The second difficulty is more complicated memory management with compressed blocks. In uncompressed address space, physical memory is managed by the OS in the unit of fixed sized pages, while in compressed address space, pages are no longer uniformly sized after compression. In order to conserve memory, the memory allocation strategy should dynamically adjust the number of physical blocks allocated to a logical page according to the runtime compression ratio. The memory allocator should therefore be able to allocate free memory either incrementally, or in variably sized blocks.

The third difficulty is modification of existing hardware components, such as the TLB and cache. As has been stated in the above discussion, if the design combines VA and uncompressed PA, both the cache tagging and TLB need to be changed. The cache tags no longer use uncompressed PA, since the address generation unit outputs PA in the compressed space. Meanwhile, the TLB should directly translate from VA to compressed PA, being burdurned with the extra responsibility of maintaining translation information for compression. The above discussion, in fact, further confims that separating uncompressed and compressed PA explicitly help isolating hardware changes and reducing both hardware and software migration cost.

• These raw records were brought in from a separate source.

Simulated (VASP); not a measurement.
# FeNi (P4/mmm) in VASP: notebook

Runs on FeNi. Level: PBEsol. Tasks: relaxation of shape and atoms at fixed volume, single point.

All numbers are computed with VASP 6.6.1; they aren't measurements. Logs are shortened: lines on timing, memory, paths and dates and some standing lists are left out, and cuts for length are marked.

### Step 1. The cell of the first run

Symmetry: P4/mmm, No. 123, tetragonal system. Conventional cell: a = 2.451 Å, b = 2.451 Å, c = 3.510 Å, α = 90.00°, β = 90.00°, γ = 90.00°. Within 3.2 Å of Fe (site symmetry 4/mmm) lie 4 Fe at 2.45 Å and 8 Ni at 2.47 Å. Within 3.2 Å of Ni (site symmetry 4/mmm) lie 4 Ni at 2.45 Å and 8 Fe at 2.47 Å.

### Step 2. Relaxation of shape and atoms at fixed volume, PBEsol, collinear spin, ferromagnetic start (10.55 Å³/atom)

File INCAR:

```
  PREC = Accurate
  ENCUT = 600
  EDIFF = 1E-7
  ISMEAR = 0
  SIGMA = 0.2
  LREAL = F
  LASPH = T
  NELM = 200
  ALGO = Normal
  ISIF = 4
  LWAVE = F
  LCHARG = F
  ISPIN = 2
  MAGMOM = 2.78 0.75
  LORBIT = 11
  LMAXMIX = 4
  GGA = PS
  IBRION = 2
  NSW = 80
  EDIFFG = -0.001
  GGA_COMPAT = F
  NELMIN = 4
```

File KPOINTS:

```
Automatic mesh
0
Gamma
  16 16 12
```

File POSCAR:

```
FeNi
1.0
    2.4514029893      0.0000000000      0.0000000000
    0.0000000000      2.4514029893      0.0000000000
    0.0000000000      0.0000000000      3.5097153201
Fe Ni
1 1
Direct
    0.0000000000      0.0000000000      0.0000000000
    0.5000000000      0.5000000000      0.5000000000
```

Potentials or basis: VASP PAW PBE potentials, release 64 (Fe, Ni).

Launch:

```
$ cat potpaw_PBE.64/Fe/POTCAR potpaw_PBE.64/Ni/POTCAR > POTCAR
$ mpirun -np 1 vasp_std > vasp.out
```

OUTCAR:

Buri addresses the above challenges with the following high-level design ideas. First, Buri adopts the three-level address mapping scheme, explicitly acknowledging an intermediate, uncompressed PA between VA and compressed PA, called the “shadow address space”. Upper level components, such as OS, cache, and TLB, always use shadow address space for space management and address translation, as in a conventional system without compression. Translation is performed by memory controllers using a dedicated mapping table in the unmapped part of physical memory, the content of which is also entirely managed by the hardware. Second, Buri allocates memory in fixed sized chunks incrementally. Only one size class is maintained to avoid the complexity of splitting and merging size classes to fulfill allocation requests. The physical storage of a 4KB compressed page is then represented by four pointers to non-continuous blocks. Note that the page size of storage allocation is orthogonal to the translation page size, which is defined by the page table structure. The memory controller always compress data in the shadow address space in the granularity of 4KB pages, regardless of the OS’s paging policy. Lastly, Buri isolates hardware changes to the memory controller and extra components added to the controller. All upper level components use the abstraction of the shadow address space without any special customization, except that the OS should support memory module hot-plug to handle dynamic compression ratio changes.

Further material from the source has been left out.